Thursday, March 14, 2013

Rogues

a.k.a. duel-wielding rouges
(sorry, couldn't help myself, pet peeve)

There are two problems with the 'rogue' archetype in RPGs. One is the WoW-clone interpretation of rogues as just people who stab things... really, really hard. The other is the more basic D&D alignment issue, the image of rogues as flighty, shortsighted, and greedy.

As far as MMOs go, the problem isn't with the archetype itself but with the oversimplification of the genre. Rogue or not, all anyone ever does in a WoW-clone is stab things. Everything revolves around damage meters. In a real MMO, PvP would create much of the demand for the currently absent roguish trickery. Infiltration, distraction and sabotage should be the main purpose of a sneak, not just popping up to stab people in the back. Scaling walls, laying traps, disrupting spellcasting, relaying information about enemy movements or disabling mechanical constructs like golems or siege equipment should all take the place of simplistic stabbity-stabbity. Oddly enough, one of the most out-and-out copyish of WoW copycats in terms of gameplay, LoTRO, also features a delightful break in that pattern. The 'burglar' class in LoTRO is not a damage-dealer in groups. Instead, its purpose is to debuff or disable mobs, manipulate aggro and most importantly initiate group maneuvers.
In PvP games, the sheer 'OMG overpower-ness' of invisibility can quickly lead to the expansion of the archetype past stabbing. The main role of the rogue class in Savage 2 was to plant bombs by enemy buildings and to dash around forcing enemies to chase him. In EVE, cloaked ships were an essential part of corporate warfare as scouts. In TF2, spies are the bane of engineers, undermining both enemy defense and offense by destroying sentry guns and teleporters. Even in WoW, in the earliest PvP instances, i spent a fair bit of my time as a druid simply keeping an eye on enemy movements while prowling around as a stealthy little cat.

However, the problem predates WoW-clones. Computer RPGs in general suffer from limitations in the kind of flexibility which would allow for trickery, from an emphasis on simple brawling. Both rogues and mages are trickster classes but trickery is almost irrelevant when the object of the game is to kill everything. A frequent source of frustration is attempting to sneak around an encounter only to be interrupted and brought out of stealth by a cutscene. Other times the problem is that characters in a computer RPG always move together, which means rogue stealth is always undermined by less stealthy characters. Most times, there is simply nowhere for a rogue to use his skills. Even games which nominally include traps and pocket-picking only do so as an afterthought, with the rewards meaningless compared to the time investment, while scouting ahead means nothing because there is no choice but to kill everything to get to a boss anyway. Even if all the above are not true, even when it is posssible to steal, sneak or bluff one's way past encounters, the rogue's role is undermined the the outdated mechanic or experience gain and levelling up. Character advacement is at the core of RPGs along with moral decisions. When advancement depends on experience gained through killing, well... shoot 'em all and let the gods sort 'em out.
The one RPG i've played which truly integrated stealth was VtM:Bloodlines. Killing was only a means to an end, giving no experience or loot in itself. 'Trash' mobs were created to be bypassed. Many missions gave even better rewards if performed without ever killing a thing.

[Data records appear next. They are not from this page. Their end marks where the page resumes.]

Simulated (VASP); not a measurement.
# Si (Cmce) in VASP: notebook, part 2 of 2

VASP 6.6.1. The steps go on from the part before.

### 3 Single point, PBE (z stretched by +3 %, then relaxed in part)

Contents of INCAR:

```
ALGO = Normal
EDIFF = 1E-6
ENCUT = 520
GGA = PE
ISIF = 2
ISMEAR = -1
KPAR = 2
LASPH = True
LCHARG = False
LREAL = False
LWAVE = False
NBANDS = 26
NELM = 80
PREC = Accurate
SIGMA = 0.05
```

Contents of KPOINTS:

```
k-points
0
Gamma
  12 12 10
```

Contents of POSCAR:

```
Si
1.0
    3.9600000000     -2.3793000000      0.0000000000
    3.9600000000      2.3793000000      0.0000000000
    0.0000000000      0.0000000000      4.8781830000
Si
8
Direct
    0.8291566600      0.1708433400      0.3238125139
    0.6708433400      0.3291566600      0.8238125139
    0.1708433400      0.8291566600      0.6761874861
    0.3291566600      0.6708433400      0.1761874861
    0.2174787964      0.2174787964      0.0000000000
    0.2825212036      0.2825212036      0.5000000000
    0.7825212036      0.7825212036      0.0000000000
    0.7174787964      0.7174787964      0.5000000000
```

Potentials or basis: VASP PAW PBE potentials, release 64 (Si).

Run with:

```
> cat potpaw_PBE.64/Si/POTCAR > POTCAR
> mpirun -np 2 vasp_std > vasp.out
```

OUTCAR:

This also brings me to the second issue, that of true role-playing, the moral character and mentality of rogues. The main reason why stealth classes hold no appeal to me in most games is that they are treated as petty thugs, sneaking around mugging people for their spare change. One of the few breaks in that routine is Vampire: the Masquerade's take on one its vampire groups, clan Nosferatu, forced to continually remain out of sight because their appearance would give them away. I like the image of the Nosferatu as spies, information brokers and secretive masters of the underworld.
It's a quick reminder that James Bond is a rogue. In the real world, the sneakiest sneaks, the ones who can make all their bluff checks at airport security and always keep an eye on what porn sites you've been visiting, are kept in pretty tight check by various power structures like national governments and organized crime. They are brainwashed into obedience, unable to break away from whichever group has their nuts in a vise. They are Lawful, even if they don't obey the same laws as the rest of us, from Odysseus to ninjas to Mata Hari and the 007s of the information age. There is no reason why spies, brainwashed wind-up toys dutifully serving the whims of military or commercial overlords, should not play a much bigger role in games' stories.

Aside from that, it's the origin story of the rogue that always grates. Every rogue in fantasy games is a gutter-rat that was forced by harsh conditions to steal to survive, yadda-yadda chaotic good heart of fool's gold. Why not a trickster like a stage magician, certainly adept at the kind of sleight-of-hand that defines the rogue archetype? Why not a blackmailer, unable to sneak anywhere but trading information to get the upper hand on others? Why not an eaves-dropping courtier or a mechanical genius specializing in traps and sabotage instead of stabbing?